I would argue that we've come somewhat close, I think, to option number two in terms of simplifying and codifying an approach. This is exactly what PIPEDA does, recognizing that technology is evolving very rapidly and the legislative process will always be behind. PIPEDA takes the approach that sets out basic principles that all organizations must follow. That allows for a great deal of flexibility to users and ultimately to a privacy commissioner in determining what is required, what level of disclosure, what type of consent, and what sort of uses are within the reasonable expectation of consumers, etc.
I think we're very close to having the right approach.
With respect to more powers to privacy commissioners to enforce, I would say that for many businesses, certainly the larger and more reputable businesses, fines and those kinds of enforcement powers are almost beside the point. The real stick, and where the rubber really hits the road for such companies, is the type of publicity you described.
When there is a major privacy breach and the company's name is all over the headlines about being hacked or about doing something inappropriate with data, that really does a lot to damage the company's brand. It makes people question their trust in the company. It makes people think that maybe they should be using alternate providers. Regardless of what the laws might be, that is what most businesses are really focused on.

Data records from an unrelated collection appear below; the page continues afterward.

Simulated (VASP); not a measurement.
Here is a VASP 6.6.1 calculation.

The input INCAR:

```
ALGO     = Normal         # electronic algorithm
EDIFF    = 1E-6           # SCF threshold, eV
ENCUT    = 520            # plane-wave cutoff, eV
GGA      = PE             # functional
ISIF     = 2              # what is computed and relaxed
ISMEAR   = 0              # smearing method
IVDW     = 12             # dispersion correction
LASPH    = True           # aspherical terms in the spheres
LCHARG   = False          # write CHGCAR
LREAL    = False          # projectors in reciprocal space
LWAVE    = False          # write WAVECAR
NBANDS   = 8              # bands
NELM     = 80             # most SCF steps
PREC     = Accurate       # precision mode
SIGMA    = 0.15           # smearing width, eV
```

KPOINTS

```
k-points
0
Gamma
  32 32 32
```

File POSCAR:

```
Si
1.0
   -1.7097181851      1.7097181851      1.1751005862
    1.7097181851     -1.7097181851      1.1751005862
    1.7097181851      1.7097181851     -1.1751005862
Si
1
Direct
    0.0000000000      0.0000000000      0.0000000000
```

One of the problems with having more enforcement powers is that it changes the essential nature of the relationship between privacy commissioners and business. Right now we generally have a fairly cooperative, sort of ombudsman-type model. I think it works fairly well. That is more conducive to organizations proactively sharing information with privacy commissioners.
If we move to a regime where there are more sanctions to be applied, it becomes much more like litigation, and I don't think that's the environment we want for privacy in Canada.